Step 4: Explore Data
Feb 26 – Mar 11 | Explore Data
Feb 26 – Mar 11 | Explore Data
If you completed Step 3 - Prepare ML tables, you have data ready for Step 4 - Explore Data.
However, before proceeding to Step 4 - Explore Data, we recommend that you replace your own output data from Step 3 - Prepare ML tables (the MEDprofiles/timePoints folder) with the data that we prepared for you (MEDomicsLab_TestingPhase_Step4.zip). This will ensure consistency of results across all participants of the Testing Phase.
An invitation to access the MEDomicsLab_TestingPhase_Step4.zip data was sent by email.
The MEDomicsLab_TestingPhase_Step4.zip also includes a new_demographic_embeddings CSV file that you will need for this Step 4 - Explore Data. The rationale behind providing this new file is explained in the "Set the demographics in T1 only" section (5:41) of the video.
The current Step 4 - Explore Data step is divided into seven parts, and involves exploring the learning set we obtained from Step 3 - Prepare ML tables of the Testing Phase as follows:
Analyze the learning set using YData profiling: Employ the YData profiling tool from the Exploratory Module to delve into your learning set. Record the percentages of missing values for each class across all time points.
Set demographic embeddings in T1 only: Based on the insights from part 1, eliminate demographic embeddings from all time point CSV files, including learning and holdout sets. Consolidate all demographic data into the T1 time point using the new_demographic_embeddings CSV file. Conduct this operation in the Input Module.
Remove chart events from T1: Referring to the analysis in part 1, eliminate chart events from the T1 datasets (both learning and holdout) using the Input Module.

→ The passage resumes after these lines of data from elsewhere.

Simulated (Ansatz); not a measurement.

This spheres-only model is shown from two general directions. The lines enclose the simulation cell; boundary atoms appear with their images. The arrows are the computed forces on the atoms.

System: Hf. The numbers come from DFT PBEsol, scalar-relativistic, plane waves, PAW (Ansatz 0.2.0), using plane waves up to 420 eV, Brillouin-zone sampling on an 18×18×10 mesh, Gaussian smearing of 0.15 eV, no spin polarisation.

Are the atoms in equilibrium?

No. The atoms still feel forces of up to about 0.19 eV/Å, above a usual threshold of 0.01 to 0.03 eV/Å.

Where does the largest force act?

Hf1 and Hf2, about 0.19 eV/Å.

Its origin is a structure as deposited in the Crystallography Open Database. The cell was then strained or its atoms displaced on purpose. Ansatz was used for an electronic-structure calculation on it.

Transform procedure events: Building on the findings from part 1, transform the procedure events columns in all time point datasets (learning and holdout sets) using the Input Module.
Analyze the learning set using D-Tale: Leverage the D-Tale tool from the Exploratory Module to scrutinize your learning set. Explore the inter-variable correlation matrices for each time point.
Analyze the learning set using SweetViz: Utilize the SweetViz tool from the Exploratory Module to study your learning set. Identify sets of variables exhibiting a high correlation rate, considering the observations made with D-Tale.
Remove high correlated columns from the time points datasets: In the Input Module, eliminate the variables identified as having high correlation rates from the time point datasets (learning and holdout sets), aligning with the insights gained in part 6.
Please note that the CSV files for the time points obtained from Step 3 - Prepare ML tables are already tagged. This is done by the MEDprofiles Module when exporting the data as time points.
Before proceeding with Step 4 - Explore Data of the MEDomicsLab Testing Phase, we recommend consulting the documentation of the Input Module and Exploratory Module.
Please consider the warnings mentioned on the Input Module page: we are continuously working on enhancing the MEDomicsLab platform.
Content
Intro 0:00
YData-profiling 0:54
Set the demographics in T1 only 5:41
Remove chart events from T1 12:04
Transform procedure events 14:00
D-Tale 18:50
SweetViz 23:24
Remove Highly Correlated Columns 28:26
Kindly be informed that the last part, 'Remove Highly Correlated Columns,' is optional as it can be time-consuming. We recognize that this process might be lengthy, and we are actively working to enhance the Delete Columns tool in the Input Module to expedite this procedure in the future. Rest assured, even if you choose not to perform this last part, we will provide you with our own output data from Step 4 - Explore Data for use in Step 5 - Create Model.
We encourage you not only to follow the video but also to independently utilize the Exploratory Module for exploring the learning set. This self-directed analysis will prove valuable in Step 8 - Challenge.